Indelible in the Hippocampus Is the Perjury

Watching my friend Mark Judge tell Martha McCallum what happened between Brett Kavanaugh and Christine Blasey Ford was a surreal experience. The answer, of course, was nothing. Ford has never offered the slightest shred of evidence that the two people ever met, much less that he tried to rape her, while Judge sat by and laughed. (Kavanaugh, by contrast, produced his teenage datebook showing that such a meeting was almost impossible.)

Nor could Ford settle on the year the event supposedly happened. Nor could she offer any witnesses, apart from a close friend, Leland Keyser, who then denied Ford’s entire story—and was mobbed by Ford’s political allies for her trouble. When Keyser refused to corroborate Ford’s fantasy, she was dismissed before the U.S. Senate by her “good friend” Ford as being crippled by an unspecified “health” issue for which she was getting help. Ford’s insinuation was that she was mentally incompetent or a “druggie,” making Keyser the third person Ford was willing to defame and perjure herself over in the effort to keep the Court free of conservatives.  

Of course, Ford has only been willing to say these things about Judge and Keyser as she sat behind the libel shield of congressional immunity. She won’t repeat these accusations outside that magic bubble. It’s worth asking why. Why doesn’t some high-profile journalist ask Ford about that? Maybe demand that Ford repeat her claims about Judge in a public forum, where they could be actionable?

Judge told the Fox Nation host the plain, unvarnished truth: He never witnessed or took part in any encounter between Kavanaugh and Ford. He never saw Kavanaugh act in the way consistent with the behavior Ford had claimed was his habit.
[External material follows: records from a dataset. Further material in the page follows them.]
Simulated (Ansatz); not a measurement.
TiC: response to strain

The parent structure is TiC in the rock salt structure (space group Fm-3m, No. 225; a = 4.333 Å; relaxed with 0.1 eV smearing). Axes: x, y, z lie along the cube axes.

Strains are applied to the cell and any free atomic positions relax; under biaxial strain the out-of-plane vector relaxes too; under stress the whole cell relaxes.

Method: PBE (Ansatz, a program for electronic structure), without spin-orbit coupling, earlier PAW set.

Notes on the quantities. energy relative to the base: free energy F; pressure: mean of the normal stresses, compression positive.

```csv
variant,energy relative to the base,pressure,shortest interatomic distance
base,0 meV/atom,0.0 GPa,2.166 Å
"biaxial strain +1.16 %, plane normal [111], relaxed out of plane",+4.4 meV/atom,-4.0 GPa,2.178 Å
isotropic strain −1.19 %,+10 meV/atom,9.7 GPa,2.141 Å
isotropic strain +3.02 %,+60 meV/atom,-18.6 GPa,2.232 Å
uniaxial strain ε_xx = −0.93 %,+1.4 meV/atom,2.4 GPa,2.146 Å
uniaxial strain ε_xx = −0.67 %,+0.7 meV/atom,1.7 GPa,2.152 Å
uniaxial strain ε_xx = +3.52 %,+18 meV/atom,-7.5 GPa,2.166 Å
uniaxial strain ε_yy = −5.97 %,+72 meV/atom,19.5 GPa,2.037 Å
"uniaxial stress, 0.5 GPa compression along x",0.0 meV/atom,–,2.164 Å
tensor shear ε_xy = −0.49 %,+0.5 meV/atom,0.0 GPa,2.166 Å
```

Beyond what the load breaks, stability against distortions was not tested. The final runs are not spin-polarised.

Judge is a man who has been through the mill. After finally getting a handle on an alcohol addiction that started in middle school, recovering from leukemia, then scraping by as a freelance writer, Judge became the drive-by victim of professional lawfare conducted by the best “opposition” researchers the left’s money could buy.

As Judge recounts in his beautiful, heartbreaking book, The Devil’s Triangle: Mark Judge vs. the New American Stasi (which I badgered him to write), he was besieged by hack journalists who demanded he answer Kafkaesque questions about “some incident” back “in the 1980s.” Later, he’d be accused on national television, by another totally unreliable witness, of taking part in a string of gang rapes at D.C. teenage parties.

Judge compares the media syndicate he faced to agents of the East German Stasi. Judge got threatening phone calls (likely from disgraced lawyer Michael Avenatti), lost most of his freelance writing work, and saw his name transformed into a byword for sexual abuse … and why?

That question has two parts, each of which Judge has been too much of a gentleman to talk about on television. As he told me after the interview, his father drilled it into him that men don’t pick on women. The first part is, “Why Kavanaugh?” and the second part is “Why Judge?”

The answers to both are easy but require the courage of bluntness—the willingness to decide that certain women, by their actions, have lost the right to expect our chivalry, just as comparable men (see Avenatti) can utterly forfeit our respect.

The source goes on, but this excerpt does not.